Why Won’t Korea Accept Japan’s Invitation to Go to the ICJ?
I’ve been trapped in an August blogging-slump. But I am roused to my keyboard by the surge of territorial disputes in Asia. China has aggressively asserted ever stronger and more expansive claims in the South China Sea, sparking dissension amongst the Association for Southeast Asian Nations (ASEAN) and serious protests in Vietnam and the Philippine. China, Taiwan, and Japan are trading diplomatic barbs over the disputed Diaoyu/Senkaku Islands. And Korea and Japan are at loggerheads over the Dokdo/Takeshima islands. All of these disputes are getting worse, not better, and are exacerbating tensions all over Asia. This is shocking for most folks over here in the States, as it is hard to imagine why all of these countries are squabbling over (for the most part) a bunch of rocks.
Of these various disputes, the Korea-Japan battle over Dokdo/Takeshima seems the best candidate for resolution by international arbitration. Japan, in fact, has formally asked Korea to submit the dispute to the ICJ for binding arbitration and has even threatened some mild economic penalties if the Koreans don’t agree. And Korea has flatly turned down Japan, which is somewhat surprising given that Korea is one of the most enthusiastic supporters of international organizations and international dispute resolution in general. The President of the ICC is a Korean national, and Korea has a judge sitting on the International Tribunal for the Law of the Sea. (Oh yeah, that UN Secretary General is from Korea too!).
According to news reports, Korean diplomats have said that the ICJ is inappropriate because the Dokdo/Takeshima islands plainly belong to Korea under international law.
“Dokdo is clearly part of Korean territory historically, geographically and under international law, and no territorial dispute exists,” said Cho Tai-young, spokesman at the Ministry of Foreign Affairs and Trade. “The Japanese government’s proposal to take the Dokdo issue before the ICJ is not worth attention.”

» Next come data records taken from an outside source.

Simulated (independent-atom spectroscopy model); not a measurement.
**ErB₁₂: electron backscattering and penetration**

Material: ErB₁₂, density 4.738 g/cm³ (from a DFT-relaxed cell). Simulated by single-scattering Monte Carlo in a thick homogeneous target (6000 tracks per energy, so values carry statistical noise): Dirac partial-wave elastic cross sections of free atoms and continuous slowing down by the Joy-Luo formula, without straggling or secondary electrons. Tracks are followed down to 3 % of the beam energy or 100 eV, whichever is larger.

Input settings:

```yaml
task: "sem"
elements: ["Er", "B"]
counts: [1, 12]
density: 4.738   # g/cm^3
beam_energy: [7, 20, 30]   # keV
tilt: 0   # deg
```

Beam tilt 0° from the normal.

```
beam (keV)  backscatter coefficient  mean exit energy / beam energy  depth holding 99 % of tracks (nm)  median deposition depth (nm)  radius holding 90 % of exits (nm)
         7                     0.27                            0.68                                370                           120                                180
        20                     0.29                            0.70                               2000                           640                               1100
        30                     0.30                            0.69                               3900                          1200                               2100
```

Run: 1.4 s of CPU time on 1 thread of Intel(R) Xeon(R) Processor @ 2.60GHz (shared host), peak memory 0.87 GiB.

From a legal perspective, this is a pretty unpersuasive response. Japan has agreed to accept any ICJ judgment. Korea has no shortage of brilliant international lawyers who could put on a terrific case at the ICJ. This whole case could be definitively resolved and a ongoing source of tension between the two neighbors could be settled amicably. The U.S. and Canada used international arbitration to settle some key disputes over the US-Canada border, with pretty good success over the years.
I suppose the answer is simply that Korea currently controls the islands, and the ICJ judgment will get Korea nothing except confirmation of what Korea already has. But if Korea continues to refuse Japan’s offer, then it is even less likely that any of these other disputes could go to international arbitration. Indeed, it suggests that international adjudication in Asia has a pretty bleak future. Korea and Japan are two of the most pro-international adjudication countries in the world. If they can’t agree to go to international arbitration, what are the chances that China (with its numerous territorial disputes with all of its neighbors) will ever agree to such arbitration?